In university we once had to implement a simple circuit that blinks an LED containing 2 chips. When we had everything wired up it simply didn't work at all. So we triple checked everything and in the end it turned out that we had a faulty chip. One of them was a quad NAND gate. We only needed on of those gates and exactly the one we used didn't work ^^
I would like to generalize Dave's advice. His case only covers that dual-purpose feature. My opinion is that every engineer who is using a microcontroller peripheral or any external chip, has to verify EVERY single associated configuration bit for the right value and read that piece of the documentation very carefully to operate that hardware correctly for the mode you're using it in.
Its also good to have a way to read back configuration data to make sure the commands did "stick", or even just dumping the value of the "ACK" bit somewhere in memory that you can read with a debugger. It can be a bit of a pain when a device has a write-only configuration port.

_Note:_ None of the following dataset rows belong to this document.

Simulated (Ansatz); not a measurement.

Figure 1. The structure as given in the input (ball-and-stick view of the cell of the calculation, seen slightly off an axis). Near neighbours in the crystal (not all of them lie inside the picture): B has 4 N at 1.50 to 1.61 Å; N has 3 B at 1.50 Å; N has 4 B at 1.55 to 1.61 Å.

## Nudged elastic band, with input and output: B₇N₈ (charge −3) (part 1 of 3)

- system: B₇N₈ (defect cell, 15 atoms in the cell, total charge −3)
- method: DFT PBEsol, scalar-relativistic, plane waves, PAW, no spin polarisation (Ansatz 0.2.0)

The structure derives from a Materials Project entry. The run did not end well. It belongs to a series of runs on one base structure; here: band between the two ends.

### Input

Hi Dave! Since I've found your blog about a month ago, I've been working through your videos "All willy nilly" when I saw this one. Your project curse came true for me as well. It was a simple op amp oscillator for a project and I could get the darn thing to work. Through troubleshooting and a MASSIVE oversight, I got it to work (single power supply trap). The amount I learned through the process was astounding. Thanks for the vids!
The most insidious new design issue I ever encountered was the same transistor failing twice after initially working, however, the third transistor worked and never failed in the prototype board on thru the 30th board. Patience is useless in this field as it is like so much dry tinder and is quickly consumed. The nuclear fuel of commitment is what you need whether it is a hobby or your job to get you thru the debug phase of issues you can't imagine and that no one has ever encountered before.
And that's just with voice. Experienced mastering engineers who know exactly what needs to be done when they hear a recording might process an entire album of 15 songs in 30 minutes if it's not extremely bad.
Yup and it's super easy. I tapped the audio real fast and applied a notch at 50hz and all odd harmonics. Completely gone, literally 5 seconds of processing. Maybe an extra 30 to transport back to editing software. Sync not an issue. Add 110hz HP, cut 2k+ by 5dB, 8dB noise removal (different to notch filters) algorithm, then +17dB soft-knee compression + soft limiting and BOOM, very clean, full-scale audio in about 90 seconds.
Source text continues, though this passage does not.